Court rules Elian stays, temporarily

Judges say wishes of the Cuban child should be weighed

Joy reigns in Little Havana

A final decision on issue of asylum is expected in May

April 20, 2000|By Lyle Denniston and Jean Marbella | Lyle Denniston and Jean Marbella,SUN NATIONAL STAFF

A federal appeals court, in a sweeping -- though temporary -- victory for the Miami relatives of 6-year-old Elian Gonzalez, ordered yesterday that he remain in this country for several more weeks and indicated that it may later force federal officials to consider granting him asylum.

The three-judge panel of the 11th U.S. Circuit Court of Appeals in Atlanta sharply questioned decisions by federal officials not to let the Cuban boy speak for himself and not to interview him to determine whether he wants asylum in the United States or to return to Cuba.

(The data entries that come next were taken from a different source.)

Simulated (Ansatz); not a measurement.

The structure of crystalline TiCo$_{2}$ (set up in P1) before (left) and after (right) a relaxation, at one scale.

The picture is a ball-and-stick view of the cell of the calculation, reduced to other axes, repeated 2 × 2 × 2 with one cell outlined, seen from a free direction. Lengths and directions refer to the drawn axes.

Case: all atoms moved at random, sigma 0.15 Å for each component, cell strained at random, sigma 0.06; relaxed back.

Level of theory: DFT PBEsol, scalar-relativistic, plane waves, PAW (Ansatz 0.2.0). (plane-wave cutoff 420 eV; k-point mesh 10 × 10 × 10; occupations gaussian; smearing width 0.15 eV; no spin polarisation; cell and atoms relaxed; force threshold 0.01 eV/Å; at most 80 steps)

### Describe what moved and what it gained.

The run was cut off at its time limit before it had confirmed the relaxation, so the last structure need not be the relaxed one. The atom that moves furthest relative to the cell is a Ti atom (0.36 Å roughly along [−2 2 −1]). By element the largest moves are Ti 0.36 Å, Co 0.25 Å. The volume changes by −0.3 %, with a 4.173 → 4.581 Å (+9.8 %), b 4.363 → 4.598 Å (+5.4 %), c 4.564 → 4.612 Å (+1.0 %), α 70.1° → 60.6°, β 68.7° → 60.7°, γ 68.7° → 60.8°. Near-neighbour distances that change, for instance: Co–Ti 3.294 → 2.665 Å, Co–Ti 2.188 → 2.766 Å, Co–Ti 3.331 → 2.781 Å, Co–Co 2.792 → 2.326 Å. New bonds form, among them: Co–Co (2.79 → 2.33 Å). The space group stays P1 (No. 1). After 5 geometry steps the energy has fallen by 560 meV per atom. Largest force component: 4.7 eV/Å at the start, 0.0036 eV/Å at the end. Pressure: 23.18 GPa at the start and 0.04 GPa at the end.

In Miami's Little Havana, where Elian has become the most celebrated of the thousands of Cubans who have adopted the neighborhood as their home, joy erupted immediately and noisily after the midafternoon announcement of the ruling.

Drivers took honking, flag-waving victory laps around the neighborhood. Several hundred demonstrators sang and cheered outside the house of Lazaro Gonzalez, the great-uncle with whom Elian has lived since being rescued off the coast of Florida on Thanksgiving Day. The boy, floating in an inner tube, was a survivor of a boat capsizing that killed his mother and 10 other Cubans escaping their homeland.

"We continue to pray so all this can come true for Elian -- that he can remain where his mother wanted him to be, in a life of freedom," Lazaro Gonzalez said.

The ruling, a surprise to most legal analysts, seemed to assume that the boy has the capacity to decide what he wants, even if it contradicts the wishes of his father, Juan Miguel Gonzalez.

The appeals court stressed that it was not issuing any final ruling on the boy's fate, and cautioned against predicting what it will ultimately decide. The court did say, however, that the Miami relatives had put forth "a substantial case on the merits" in challenging the government's refusal to consider asylum for the boy.

No part of the ruling barred federal officials from removing the boy from his Miami relatives and transferring him to his father.

Attorney General Janet Reno, on a trip to Oklahoma City, said that "the court order does not preclude me from placing Elian in his father's care while he is in the U.S." Reno said nothing, however, about the timing of any such move, or how it might be done.

The father's U.S. lawyer, Gregory Craig, called on Reno "to take immediate action" to transfer the boy.

`Only cause more harm'

"It is unconscionable to wait one day longer," Craig said. "To do so will only cause more harm to Elian."

One of the Miami relatives' attorneys, however, called on federal authorities not to remove the child from his home of 4 1/2 months while the appeals process continues. The court has scheduled a hearing for May 11.

"We call upon the [Immigration and Naturalization Service] to take no precipitous action between now and when the appeal is heard," said attorney Kendall Coffey. "It is so clear the rights of the child need to be heard without any further disruption, without any further dislocation, without any further trauma of any sort."

The court ruling emboldened at least one Cuban-American exile leader to predict violence if government agents should try to take the boy from Little Havana before the appeals process concludes.

`Would not want to be here'

"If the child receives proper treatment and arguments on both sides are heard and a wise decision is made, I think the community would accept" removing Elian from his great-uncle's home, said Jose Basulto, leader of the exile group Brothers to the Rescue. "But your guess is as good as mine if Reno comes to get this child. I sure would not want to be here. ... It would be great if the father came here. However, the father is under the control of the government of Cuba. He is a puppet of Fidel Castro."

Reno, INS criticized

The 16-page appeals court opinion was pointedly critical of Reno and U.S. immigration officials for how they have interpreted federal law governing Elian's future. And the court's comments, though not binding conclusions, appeared to set the stage for a potential conflict between Elian and his father.

Reno and officials of the Immigration and Naturalization Service have insisted that only the father can speak for the boy. They have said they will honor Juan Miguel's

jv0 decision not to seek asylum for Elian. The father has reaffirmed that decision since coming to this country. He has also said he intends to return to Cuba once he and Elian are reunited.

The appeals court said its view of the law -- subject to change after further legal arguments -- is different from the government's. Federal immigration law, it noted, allows "any alien" present in the U.S. to ask for asylum and that there is no exception even for very young children like Elian.

Congress takes priority

"To some people," the court said, "the idea that a six-year-old child may file for asylum in the U.S., contrary to the express wishes of his parents, may seem a strange or even foolish policy."